An impulsive 1-2-3-4-5 intermediate rally was expected in April 13 --- further updated last May 15 and May 28:

<< SnP500 April 13 Trade Entry Setup:

<< May 15 Intraday EWA:

<< May 28 Update:

Nominal Target was 2003 with an upper range of 2047 using the May 15 update.


SnP500 rallies above the 1961 which was the maximum allowed run up for the Ending Diagonal (or Terminal Triangle) to remain valid as illustrated on my Comment of June 13:

<< SnP500 Consolidation Phases:

The Terminal Triangle Scenario was invalidated that sets the stage for the strong rally late last week.

Right now, high probability conservative scenario is that the 3rd wave failed to become an extended wave:

>> SnP500 Right Now:

This in turn qualifies the 5th to become the longest and/or extended wave with a Nominal Target of 2015 and a potential Extended Target Range of 2059 with Upper Limit if 2129.

* An Spiral Meltup of 1-2-i-ii-iii-iv-v-3-4-5 is the aggressive scenario, with a good possibility = as SnP500 consolidated for 16 days in March/April with only 13 days of extremely shallow higher high higher low consolidation range last June. Usually, a 4th wave would consume 1.27x to 1.62x of the 2nd when the 4th becomes shallow specially with higher highs higher lows patterns. A spiral meltup could be the higher probability if the consolidation range of June, 2014 was = or < 8 days. Unfortunately, with 13 days consolidation range; it is better to be more conservative rather than be aggressive for this particular swing trade.

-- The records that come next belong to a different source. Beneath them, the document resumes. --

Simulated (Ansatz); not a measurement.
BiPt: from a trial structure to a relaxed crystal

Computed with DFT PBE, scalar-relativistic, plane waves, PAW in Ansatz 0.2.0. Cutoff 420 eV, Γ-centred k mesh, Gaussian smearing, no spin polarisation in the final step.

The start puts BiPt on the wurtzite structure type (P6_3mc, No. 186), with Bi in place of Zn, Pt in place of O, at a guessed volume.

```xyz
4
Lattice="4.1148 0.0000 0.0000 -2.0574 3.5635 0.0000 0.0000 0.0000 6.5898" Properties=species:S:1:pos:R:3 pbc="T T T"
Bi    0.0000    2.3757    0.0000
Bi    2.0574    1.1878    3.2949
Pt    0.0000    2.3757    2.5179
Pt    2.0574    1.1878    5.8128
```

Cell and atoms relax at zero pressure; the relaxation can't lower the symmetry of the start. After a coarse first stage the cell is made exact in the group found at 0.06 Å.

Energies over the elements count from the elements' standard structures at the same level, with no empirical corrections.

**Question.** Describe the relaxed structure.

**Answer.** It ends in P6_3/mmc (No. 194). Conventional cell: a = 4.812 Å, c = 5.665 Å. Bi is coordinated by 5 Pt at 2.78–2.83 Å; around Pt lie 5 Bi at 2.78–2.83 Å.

On the 30min chart a minor complex i-ii-1-2-3-4-5-iii-iv-v is in progress from the June 26 bottom with 1997 Nominal Target and an Upper Range of 2010.

>> SnP500 Intraday EWA:

Whether this will become the i-st wave of the blue 5th on the daily or the blue 5th itself remains to be seen.


Dow Jones has a different pattern from SnP500 since May 2013 and a 'Running Correction' was emphasized on the daily chart:

>> Dow Jones Daily Chart EWA:

The aggressive wavecount for Dow Jones is more for the uber-Bulls.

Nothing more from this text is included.